The CSSTA opened 64 sectors of the Taiwanese economy to Chinese investment and 80 sectors of the Chinese economy to Taiwanese investment. The service industry alone occupies 70% of the Taiwanese economy. Investment in the area would, therefore, boost Taiwan's overall economy significantly. However, services in Taiwan are provided on a far smaller scale than in China. According to the economic analysis of Taiwan conducted by the Heritage Foundation, small and medium-sized enterprises are the backbone of Taiwan's economic expansion. On the other hand, services are provided on a far larger scale in China, given the prominence of e-commerce and government investment in conglomerates in the industry. Investment in the small and medium-sized businesses in Taiwan would, therefore, allow Chinese industries to gain control over the businesses fairly easily. The inflation of services supported by Chinese investment would decrease the value of the individual worker in each of the smaller businesses, effectively combining the businesses into larger clusters that function more like a corporation under the support of Chinese investors. Eventually, this would allow Chinese investors to consolidate a major percentage of Taiwan's entire service industry.

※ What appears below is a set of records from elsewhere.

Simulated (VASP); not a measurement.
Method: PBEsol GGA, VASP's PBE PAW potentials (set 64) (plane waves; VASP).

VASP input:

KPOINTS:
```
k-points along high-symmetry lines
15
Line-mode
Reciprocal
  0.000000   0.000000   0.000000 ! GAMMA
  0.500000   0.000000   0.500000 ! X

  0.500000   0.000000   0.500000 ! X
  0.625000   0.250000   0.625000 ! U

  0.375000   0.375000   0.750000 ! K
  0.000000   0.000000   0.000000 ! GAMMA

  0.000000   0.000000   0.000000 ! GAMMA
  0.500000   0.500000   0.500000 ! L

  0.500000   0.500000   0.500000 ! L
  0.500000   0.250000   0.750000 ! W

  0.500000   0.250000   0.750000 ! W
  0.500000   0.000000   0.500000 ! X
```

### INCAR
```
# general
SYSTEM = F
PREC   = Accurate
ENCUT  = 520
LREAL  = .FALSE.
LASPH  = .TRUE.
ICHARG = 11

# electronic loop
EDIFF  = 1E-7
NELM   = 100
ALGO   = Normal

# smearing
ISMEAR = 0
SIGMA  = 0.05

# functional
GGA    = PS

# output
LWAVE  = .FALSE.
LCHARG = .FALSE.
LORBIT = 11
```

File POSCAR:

But of course, all this is just projections. So far, the stagnation of Taiwan's economy has kept Chinese investors out of small businesses. The increasingly competitive Chinese investors (which is ironic because the People's Republic of China is ruled by the Communist Party) are reluctant to take the risk and invest in a collection of businesses that would likely not profit. However, the CSSTA has given the People's Republic of China greater control over the individual Taiwanese worker. It is reported by the Economist that one-tenth of working-age Taiwanese now live in mainland China. The shift in the labor market decreases the efficiency of the Taiwanese manufacturing industry. According to Los Angeles Times, more than 40% of Taiwanese exports and more than 70% of Taiwan's outbound investments go through China. 79% of those exports are low-value-added midstream components such as parts of shoes, clothes, and electronics. Those products are then assembled in China before they are exported, generating more profit for the Chinese manufacturing industry with low returns for Taiwanese manufacturers. The smaller industries in Taiwan are decreasing in size due to the shrinking labor market, making them more vulnerable to the exploitation of foreign markets. The free trade agreement, starting with the ECFA and reinforced by the CSSTA, is, therefore, undermining Taiwan's economic system from its very foundation -- the source of labor.